Site Proposed For Oxford Charter School

by on January 27, 2011

   A  split site has been approved in Aliso Viejo for Oxford Preparatory Academy (OPA), assuming Oxford’s charter is approved by the Capo Board on February 8.  The District was legally obligated to study and propose a site because Oxford’s number of prospective students exceeded the threshhold necessary to put the onus on Capo.  The District staff disclosed the locations in a specially called Board meeting Tuesday.

   The District is proposing an allocation of 11 K-5 classrooms at Foxborough Elementary and 5 classrooms at Aliso Viejo Middle School for grades 6-8, both in the City of Aliso Viejo.  About 1,500sf would be allowed for administration. The distance between the schools is about 2.2 miles or 7 minutes travel time. [Map]

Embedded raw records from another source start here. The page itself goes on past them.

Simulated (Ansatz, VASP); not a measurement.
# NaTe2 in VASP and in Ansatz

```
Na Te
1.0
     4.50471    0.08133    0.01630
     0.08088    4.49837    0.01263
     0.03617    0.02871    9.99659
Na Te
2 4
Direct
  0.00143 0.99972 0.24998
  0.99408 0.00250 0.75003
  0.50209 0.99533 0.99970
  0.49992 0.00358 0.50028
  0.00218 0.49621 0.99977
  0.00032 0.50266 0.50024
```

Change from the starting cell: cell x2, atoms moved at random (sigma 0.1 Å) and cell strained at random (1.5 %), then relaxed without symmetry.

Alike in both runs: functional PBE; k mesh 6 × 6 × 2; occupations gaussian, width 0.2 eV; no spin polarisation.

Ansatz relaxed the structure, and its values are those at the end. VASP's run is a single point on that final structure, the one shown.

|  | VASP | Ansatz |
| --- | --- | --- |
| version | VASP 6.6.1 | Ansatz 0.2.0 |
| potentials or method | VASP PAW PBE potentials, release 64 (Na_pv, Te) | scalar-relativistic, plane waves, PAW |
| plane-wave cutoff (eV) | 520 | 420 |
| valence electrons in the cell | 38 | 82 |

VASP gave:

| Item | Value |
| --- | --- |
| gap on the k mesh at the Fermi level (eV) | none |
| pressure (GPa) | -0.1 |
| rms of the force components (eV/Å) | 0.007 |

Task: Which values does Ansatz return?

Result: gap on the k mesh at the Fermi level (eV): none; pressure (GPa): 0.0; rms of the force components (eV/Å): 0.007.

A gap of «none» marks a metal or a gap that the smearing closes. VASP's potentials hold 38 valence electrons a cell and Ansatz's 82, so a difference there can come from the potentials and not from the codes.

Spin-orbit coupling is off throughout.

   Part of the Foxborough facility is already being leased to two other schools, but those leases expire at the end of this school year.  Staff proposes cutting space for Journey Charter School in half, and entirely terminating a lease for the private Niguel Children’s Center Preschool.  As part of the Board’s approval, staff was instructed to work with Oxford and Journey to see if the arrangement could be improved.

    Oxford hoped to move into the closed O’Neill Elementary School in Mission Viejo last Fall. It’s 300-page charter was approved by the Chino District last year, and a location granted there for 2010-2011, but a proposed charter in SVUSD for Mission Viejo was scuttled largely by the efforts and influence of former Superintendent Steven Fish in one of his pre-retirement acts.  O’Neill is about 5 miles and 15 minutes from Foxborough.

   OPA was subsequently attracted by the demographics of the adjacent Capo District and submitted its proposed charter there a few months ago.  Nearly 600 students, 500 from CUSD and 100 from SVUSD, were submitted by parents as intended students.

   Charter schools have been strongly endorsed by both state and federal education policies, but are largely opposed by teacher unions.  Following November’s election gains by union-backed candidates, the CUSD Board is more evenly split between liberal and conservative factions. So the charter debate could result in a 4-3 vote, assuming Oxford finds the split campus offer acceptable.

   The costs to the District in franchising a charter school are legally irrelevant in the approval process.  The District is estimating those expenses, however, will be about $700,000.  About $500,000 would be a one-time startup expense, with $200,000 in recurring annual expense.  Charter schools are state-funded non-tuition public schools with some District oversight, but they are separate non-profit organizations operating under their own Boards of Directors. Capo has calculated Oxford’s lease payments to the District at $2.95 per square foot per year, totalling over $68,000.

      Oxford’s instructional approach is to create a college-themed atmosphere which prepares K-8 students to pursue university level academic studies. The curriculum is designed to teach critical thinking and instill self-motivation.  The strategy is based on the  Theory of Multiple Intelligences, known as MI, created by Harvard Professor Howard Gardner in his 1983 book, Frames of Mind.


{ 2 comments… read them below or add one }

Felicia Golemo January 28, 2011 at 5:46 pm

Sounds like an innovative approach and a great choice option. I wonder, do the children have to test to be included in a school like this or can any family choose a charter school? I have studied a bit about Gardner’s Theory of Multiple Intelligences as it relates to Early Childhood Education and it has seen lots of success. Too bad SVUSD did not want to utilize O’Neill for this, however maybe there were not enough young children in Mission Viejo area or enough support that was exhibited at the time for such a venture. Changes are coming and I look at the possibilities with an open mind at this point in time.

Erika Schulte January 29, 2011 at 3:10 pm

In response to the question above, Oxford Preparatory Academy will be open to all students in California. Priority will be given to CUSD students, but there are no exams or admission requirements. It will be a public, tuition-free school that is another choice for parents (just as CUSD’s other 4 independent charters are). After enrollment, all students (and their parents) will be screened to determine their areas of strength and weakness in Gardner’s eight intelligences, to determine how they learn best – however, it is very important to note that this screening takes place AFTER enrollment and IS NOT used to determine admission or placement.

I applaud CUSD for embracing the exciting advances that are occurring in public education, and appreciate the districts willingness to offer the best choices for parents.